For the first time in the history of presidential elections, neither of the two established parties, the Conservatives and the Socialists, have advanced to the second round of voting. Instead, Emmanuel Macron and Marine Le Pen will face off on 7 May as predicted. We can therefore breathe a sigh of relief... for the moment. There are two reasons to feel relieved: First, because the polling agencies were fairly accurate this time, thus lending added credibility to their predictions for the second round, in which Macron currently leads Le Pen by a clear margin of 62% to 38%. Second, we have avoided the nightmare scenario of a Le Pen-Mélenchon match-up, which means that the risk of a Frexit is significantly reduced. Indeed, as explained in our article “France heads to the polls”, Macron is pro-European, and believes that France’s future lies within a strong European Union. As a result, the euro has risen sharply, with both EUR/USD and EUR/CHF trading at their highest levels in several weeks. The French CAC 40 index has seen an even steeper rise, and is currently trading 4% higher than last Friday. The same relief is being felt everywhere, due in part to the fact that no hidden pockets of voter support materialised to lift Le Pen to a stronger-than-expected result.

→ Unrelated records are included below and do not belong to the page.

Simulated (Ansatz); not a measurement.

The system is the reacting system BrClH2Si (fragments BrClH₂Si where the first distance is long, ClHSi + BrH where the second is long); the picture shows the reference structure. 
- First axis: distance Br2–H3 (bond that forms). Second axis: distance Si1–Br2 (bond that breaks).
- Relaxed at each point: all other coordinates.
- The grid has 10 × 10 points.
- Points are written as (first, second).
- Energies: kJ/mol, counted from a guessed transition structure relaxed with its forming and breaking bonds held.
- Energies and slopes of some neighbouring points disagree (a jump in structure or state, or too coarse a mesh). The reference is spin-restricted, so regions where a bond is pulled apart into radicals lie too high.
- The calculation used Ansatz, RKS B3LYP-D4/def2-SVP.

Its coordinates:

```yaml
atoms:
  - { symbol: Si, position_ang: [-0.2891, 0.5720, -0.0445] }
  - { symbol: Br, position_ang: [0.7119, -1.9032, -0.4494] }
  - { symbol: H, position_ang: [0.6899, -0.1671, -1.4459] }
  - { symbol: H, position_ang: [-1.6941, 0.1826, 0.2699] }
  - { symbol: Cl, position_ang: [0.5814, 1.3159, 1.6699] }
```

In addition, a win for Macron would mean an additional step towards the normalisation of the ECB policy. If Germany’s fall elections and Italy’s vote early next year follow France and the Netherlands’ example in keeping both far-left and far-right forces in check, the ECB could move rapidly away from its zero interest rate policy and quantitative-easing programmes.
This would in turn be very good news for the SNB, which has been under heavy pressure since the start of the financial and banking crisis in 2008.
But for all the euphoria, there is still a risk of a surprise victory for Le Pen in the second round. Brexit and last year’s elections in the US stand as cautionary examples of voter unpredictability.